TRANSFORMERS
This fall, structured jackets are kicking Michelle Obama’s cardigans to the curb.
After several seasons of sweet and ladylike, fashion has found its edge. The jacket -- be it long, loose and boyfriend-style by Stella McCartney, shrunken into a schoolboy silhouette at J.Crew, sequin-dusted at Zara, cropped and rendered in crisp white from 3.1 Phillip Lim or studded and shoulder-padded at Balmain -- is the key to fall’s strong mood.
And for good reason. No other piece of clothing, except perhaps a pair of heels, is as transformative. A jacket is an instant confidence-builder in uncertain times. It’s a kind of body armor that makes you sit straight and walk tall, and it covers a multitude of imperfections.
This season, the jacket is at the center of the 1980s trend, the motorcycle trend, the aviator trend and the return-to-professional-dressing trend. A jacket need not be expensive to command respect. But there is nothing like a jacket to make you appreciate good design -- the elegant drape of a shawl collar, the gentle embrace of a shaped waist, the perfect peak of a shoulder.
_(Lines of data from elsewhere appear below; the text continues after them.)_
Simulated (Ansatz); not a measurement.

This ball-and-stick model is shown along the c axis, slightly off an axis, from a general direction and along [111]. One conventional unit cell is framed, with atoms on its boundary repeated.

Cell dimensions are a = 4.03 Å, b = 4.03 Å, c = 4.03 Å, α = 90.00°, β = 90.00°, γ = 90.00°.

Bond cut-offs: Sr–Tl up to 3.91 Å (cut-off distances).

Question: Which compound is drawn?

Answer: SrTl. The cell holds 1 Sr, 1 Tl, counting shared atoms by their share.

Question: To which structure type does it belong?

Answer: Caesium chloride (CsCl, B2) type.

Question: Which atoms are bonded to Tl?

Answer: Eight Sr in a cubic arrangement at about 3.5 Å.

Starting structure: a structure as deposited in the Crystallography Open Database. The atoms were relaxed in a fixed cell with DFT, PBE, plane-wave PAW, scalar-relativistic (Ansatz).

If all this talk about jackets sets off a wave of nostalgia for Pat Riley, “Miami Vice” and Melanie Griffith in “Working Girl,” remember: There is a difference in how jackets are being worn this fall and how they were worn in the Armani heyday of the ‘80s and ‘90s with pleated, full-legged trousers and corporate-looking, matchy-matchy pencil skirts.
The trick now is to balance a strong jacket with some leg. That could mean a bandage skirt (if you’re 22), leggings, skinny jeans or even just a strappy shoe. Because this time around, women aren’t just dressing like the boys, they’re making jackets their own.